Who are the good guys in Bosnia?

War in the Balkans

THE REACTIONARY wars waging across the borders of ex-Yugoslavia have produced an interesting split amongst the revolutionary left in this country. There have been some surprising - if not shocking - ideological realignments.

Completely out of character, thankfully, both the Socialist Workers Party and Militant Labour have adopted a relatively principled position. They have correctly denounced all sides as equally reactionary and have not attempted to paint the war ‘red’ in any shape or form. This is a positive development. During the Falkland/Malvinas Island war, ML tried to give British imperialism a progressive tinge by transforming the conflict into a “socialist war” against “Argentinian fascism”.

Of course, the SWP’s ‘a pox on all houses’ approach is motivated more by moralism and semi-pacifism than by revolutionary defeatism (the necessity to transform a reactionary civil war into a revolutionary civil war). However, at least it runs against the tide of bourgeois opinion.

Not so with other ‘revolutionary’ left organisations. The events in Bosnia and elsewhere have seen these organisations diverted from the general orbit of working class politics by the gravitational pull of pure bourgeois politics. The perfect example of this is the Workers Revolutionary Party.

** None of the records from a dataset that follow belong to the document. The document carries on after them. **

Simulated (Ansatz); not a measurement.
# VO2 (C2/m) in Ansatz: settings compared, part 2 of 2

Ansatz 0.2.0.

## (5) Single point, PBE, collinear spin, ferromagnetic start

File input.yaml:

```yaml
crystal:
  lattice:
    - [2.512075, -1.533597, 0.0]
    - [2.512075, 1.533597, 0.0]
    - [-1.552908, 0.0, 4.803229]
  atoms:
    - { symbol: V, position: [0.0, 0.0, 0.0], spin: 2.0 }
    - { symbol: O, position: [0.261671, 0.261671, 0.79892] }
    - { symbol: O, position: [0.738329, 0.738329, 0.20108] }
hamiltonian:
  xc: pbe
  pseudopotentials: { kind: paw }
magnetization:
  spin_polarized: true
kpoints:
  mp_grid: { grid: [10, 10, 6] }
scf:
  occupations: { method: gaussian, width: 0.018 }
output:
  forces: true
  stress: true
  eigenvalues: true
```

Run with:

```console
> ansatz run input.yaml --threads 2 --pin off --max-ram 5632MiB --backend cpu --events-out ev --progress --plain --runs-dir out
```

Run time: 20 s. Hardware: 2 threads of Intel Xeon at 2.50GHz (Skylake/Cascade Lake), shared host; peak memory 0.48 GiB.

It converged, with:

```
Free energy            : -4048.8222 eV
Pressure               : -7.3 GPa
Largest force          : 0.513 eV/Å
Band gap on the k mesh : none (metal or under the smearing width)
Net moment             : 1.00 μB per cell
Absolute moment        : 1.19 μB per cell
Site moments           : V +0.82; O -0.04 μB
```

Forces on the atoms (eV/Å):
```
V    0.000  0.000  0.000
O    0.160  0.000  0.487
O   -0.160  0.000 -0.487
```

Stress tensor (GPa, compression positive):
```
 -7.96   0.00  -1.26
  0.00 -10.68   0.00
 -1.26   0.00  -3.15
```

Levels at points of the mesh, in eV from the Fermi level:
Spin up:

Disgracefully, the WRP has aligned itself with explicitly anti-working class pressure groups such as the Bosnia Solidarity Campaign and The Alliance for the Defence of Bosnia-Herzegovina. Both back the reactionary muslim-dominated regime in Bosnia. They both call upon the imperialist powers to bomb Serbian forces, if not Serbia itself. The fact that the WRP is quite prepared to uncritically dovetail with these organisations - even appealing for donations to be made to them in its paper, Workers Press - demonstrates its anti-Marxist and thoroughly reactionary world outlook.

On the ‘Stop the Rape of Bosnia’ march and rally on July 29 the WRP stood alongside the Bosnian ambassador, Michael Foot and the Muslim Solidarity Committee. Not a single word of criticism is offered by the WRP, which wants to be part of a (very) ‘popular front’ in support of the Bosnian regime.

True to its paranoid tradition, the WRP has conjured up a fantastic conspiracy theory. Apparently the Serbian forces of Milosevic and Karadzic are “backed by their allies among the Great Powers”. The WRP propagates the view that the entire conflict is purely the product of a “Serbian war of aggression against Bosnia-Herzegovina and Croatia” (Bosnia Special, July 29).

The grisly events of this week expose the grotesque nature of WRP-style politics. The Croatian blitzkrieg against the Krajina Serbs, leading to the mass exodus of up to 200,000 Serb civilians, has not been met with a united roar of disapproval from the ‘pro-Serb’ Western powers. The biggest single population move during the whole war is, strangely enough, not an example of ‘ethnic cleansing’, but ‘evacuation’. Indeed, the US secretary of state, Warren Christopher, said the Croatian victories could result in a “new strategic situation that may turn out to be to our advantage”.

Ghoulishly, Martin Woollacott of The Guardian, enthused: “Croatian victories in Krajina bring possibilities ... One is for the progressive defeat of the rebel Serbs in Bosnia” (August 7). We can only presume that the WRP would endorse Woollacott’s ‘optimism’, given their shameless tail-ending of Croatian and ‘Bosniac’ (Bosnian Muslim) chauvinism.

The WRP’s rapid descent into the gutter is the logical outcome of its ‘lesser of two evils’ method. This subordinates all tasks to the “anti-fascist” struggle (ie, against anything the Serbs do). Communists, on the other hand, condemn all anti-working class forces, and fight for a working class solution to the meltdown in ex-Yugoslavia.